Sunday, May 4, 2014

Week 4/21: Please blog on some question you may have with your essay for the course. Also, please answer some Quintilian questions from DavidR's blog in his blog.

David summary of Quintillian focused heavily on goodness. Clearly goodness back then is not synonymous with goodness today.  David notes that Quintilian “believes that audiences will believe virtuous people more readily and more fully than others, particularly when there is great uncertainty re: a topic or when opinions are divided.” I find this to be true. Credibility is a hug factor in believability – credibility can be divided between expert knowledge and unbiased. Being unbiased is basically being good – in so much as that you let the facts speak for themselves and you aren’t driving a personally profitable agenda.

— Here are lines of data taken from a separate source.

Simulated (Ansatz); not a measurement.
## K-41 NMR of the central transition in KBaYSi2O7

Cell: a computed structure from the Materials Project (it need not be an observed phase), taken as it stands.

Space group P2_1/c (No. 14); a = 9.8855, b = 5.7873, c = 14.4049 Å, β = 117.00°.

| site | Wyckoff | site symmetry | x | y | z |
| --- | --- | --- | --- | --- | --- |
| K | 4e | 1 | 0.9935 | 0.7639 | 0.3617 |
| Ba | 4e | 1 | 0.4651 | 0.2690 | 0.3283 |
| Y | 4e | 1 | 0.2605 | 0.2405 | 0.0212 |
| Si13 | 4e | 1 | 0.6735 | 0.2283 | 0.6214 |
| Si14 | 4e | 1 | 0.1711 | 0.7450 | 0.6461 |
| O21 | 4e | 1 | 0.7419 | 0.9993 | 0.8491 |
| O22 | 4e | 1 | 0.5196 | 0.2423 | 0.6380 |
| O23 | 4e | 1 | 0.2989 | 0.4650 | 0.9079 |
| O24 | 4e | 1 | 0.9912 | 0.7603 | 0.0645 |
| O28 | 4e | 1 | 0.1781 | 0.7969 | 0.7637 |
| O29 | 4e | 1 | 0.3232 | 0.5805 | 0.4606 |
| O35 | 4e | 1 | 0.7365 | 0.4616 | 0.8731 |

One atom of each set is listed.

One of David’s questions asked “Do you believe that someone who uses language eloquently and effectively (eloquentia perfecta) is a good person?” He basically goes on to provide an excellent example in his second question citing Hitler.


I also think that using language eloquently and effectively is completely uncoupled from goodness. This directly relates to Angela’s discussion of Cicero’s De Oratore – where he asks us to separate the content from the style. This is very interesting to me for a variety of reasons. In class I remember we mentioned content <the words> and how they can be visually manipulated via cascading style sheets for websites, or marked up with XML for electronic publishing. This also bleeds into the topic on my final paper on English Second Language authors. They are undoubtedly content matter experts – but how they style language is often less than optimal for native speakers. So are ESL authors less good? They are certainly less skilled at persuading in English – but this does not correlate at all with them conducting inferior science. So does Quintilian’s goodness theory apply in this context?  I personally believe the theory is situationally relevant to that time and place – but is not timeless or universally applicable.